Thursday, 6 July 2023

Tanoto Foundation Collaborates with Asia Philanthropy Circle on Early Childhood Development Study

Singapore, 6 July 2023: Asia Philanthropy Circle (APC) has today released the results of its Regional Early Childhood Development (ECD) Landscape Study. The study is the first of its kind and is the most comprehensive mapping to date of parenting and early childhood programmes across Asia, with a particular focus on China, Singapore, Indonesia and the Philippines.

The study was conducted by the Centre for Evidence and Implementation (CEI) and supported by Tanoto Foundation and other APC members and philanthropists in the region.

The findings of the study show that across all four countries, there has been a clear increase in government commitment to provide holistic support to children, families, and communities. This is evidenced by existing policies and legislation, as well as significant investments into healthcare and early education. However, the study also indicates that, while national policies exist, there are significant challenges to their local implementation, including the lack of sustainable financing, capacity, and knowledge in the sector, as well as other socio-economic and cultural barriers.

“Early childhood is a crucial time for development that will have far-reaching impacts later in life. We wanted to fund this research to better understand the needs of ECD systems in these countries. The objectives of this research are aligned with our own efforts to catalyse support for initiatives that promote quality early childhood development across the region,” said Belinda Tanoto, Member of the Board of Trustees, Tanoto Foundation.

Tanoto Foundation, which was founded in 1981 by Sukanto Tanoto, was the first organisaton to approach APC to propose a regional study to better understand the gaps and identify potential areas for collaboration in the ECD area.

“Philanthropists across the region, including many of APC’s members, are already doing so much work around early childhood, but understanding the landscape enables everyone to be more strategic in their programming,” said Stacey Choe, Chief Operating Officer, Asia Philanthropy Circle. “This research helps the philanthropy sector drill down on what’s not being addressed, and find areas where we can work together to create greater impact.”
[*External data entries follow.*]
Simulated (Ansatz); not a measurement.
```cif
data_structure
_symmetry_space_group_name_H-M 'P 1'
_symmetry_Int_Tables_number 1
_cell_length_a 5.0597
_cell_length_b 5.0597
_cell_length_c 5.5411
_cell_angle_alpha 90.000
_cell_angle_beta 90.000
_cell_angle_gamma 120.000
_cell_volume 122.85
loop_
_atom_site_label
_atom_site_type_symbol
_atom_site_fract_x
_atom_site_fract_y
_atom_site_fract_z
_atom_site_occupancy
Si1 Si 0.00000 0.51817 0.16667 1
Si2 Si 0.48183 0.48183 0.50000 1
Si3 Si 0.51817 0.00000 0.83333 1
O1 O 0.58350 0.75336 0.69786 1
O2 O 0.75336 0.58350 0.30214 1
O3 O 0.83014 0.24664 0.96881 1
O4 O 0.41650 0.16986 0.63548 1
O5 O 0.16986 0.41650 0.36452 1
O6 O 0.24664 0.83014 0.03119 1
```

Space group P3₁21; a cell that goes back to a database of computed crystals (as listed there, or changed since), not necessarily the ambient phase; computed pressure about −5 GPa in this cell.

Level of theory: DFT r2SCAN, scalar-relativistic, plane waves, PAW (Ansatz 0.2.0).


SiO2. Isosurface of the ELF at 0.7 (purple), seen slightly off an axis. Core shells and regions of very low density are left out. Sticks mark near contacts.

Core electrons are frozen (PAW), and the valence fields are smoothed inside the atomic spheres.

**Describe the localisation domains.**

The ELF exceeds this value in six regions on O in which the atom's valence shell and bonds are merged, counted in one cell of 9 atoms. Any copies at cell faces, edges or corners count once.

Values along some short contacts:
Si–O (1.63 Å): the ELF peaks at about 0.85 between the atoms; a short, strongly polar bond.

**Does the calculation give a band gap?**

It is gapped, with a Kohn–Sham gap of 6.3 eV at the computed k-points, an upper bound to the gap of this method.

Part of the study’s aim is to guide donors, service providers, government agencies, and other key stakeholders towards these gaps that require further intervention, and to provide recommendations where sectors could collaborate to strengthen and improve outcomes in the region.

“Without a clear understanding of the current situation across a country or region, stakeholders often work in fragmented or disjointed ways, doubling efforts or investing in programmes that do not best meet the needs of the population,” said Dr. Gayatri Kembhavi-Tam, Associate Director, CEI, who led the study.

Early childhood development lays the foundation for a child’s physical, emotional, and intellectual well-being, and is a strong predictor of long-term development. Recent evidence shows that giving children the best start in life requires access to comprehensive programmes and services between birth and six years that address their health and developmental needs, including early education. Some of the common gaps across the region that have emerged that require further attention include:

  • Paradoxical “double burden” of malnutrition and obesity. Malnutrition and stunting cases in Indonesia and the Philippines are still high, while there is a rise in number of overweight and obese children across all four countries. This points to a potential lack of access to information for caregivers on the right nutrition and healthy food.
  • Inequity in access to health services for some populations, due to financial restrictions, or availability of services such as for rural areas, and the shortage of trained professionals.
  • Lack of attention on the home learning environment, and to the role of fathers. Both factors have critical impact on ECD.
  • Lack of capacity in the ECD sector. There is a need to train, retain, and recognise those in the ECD workforce -such as healthcare providers, teachers, and social workers – in order to improve the quality of services and support they can provide to families.
  • Lack of reliable, national-level data and research to support evidence-based decision-making. There is a need to support and recognise research and data collection to better understand community needs, what programmes are working, in order to make better policies and decisions.
  • Lack of coordination among actors. There is a need to convene policymakers, NGOs, funders, service providers and community members to improve implementation of policies and initiatives.

The study, which took place over the course of a year in 2022, examined a total of 276 programmes, 145 national and sub-national policies related to ECD across all four countries. In addition, CEI also interviewed 52 stakeholders from government, academia, and non-governmental and philanthropic organizations.

The study is the product of a joint regional collaboration led by APC in partnership with CEI and the Centre for Holistic Initiatives for Learning and Development (CHILD), and supported by 11 APC members and philanthropic organisations across the region, including Tanoto Foundation, the Ayala Foundation (Philippines), Bakti Barito Foundation (Indonesia), Djarum Foundation (Indonesia), Knowledge Channel Foundation (Philippines), IshK Tolaram Foundation (Indonesia), Li Foundation (Singapore), Nomura (Singapore), Quantedge Advancement Initiative (Singapore), Ramon Aboitiz Foundation (Philippines) and Zuellig Family Foundation (Philippines).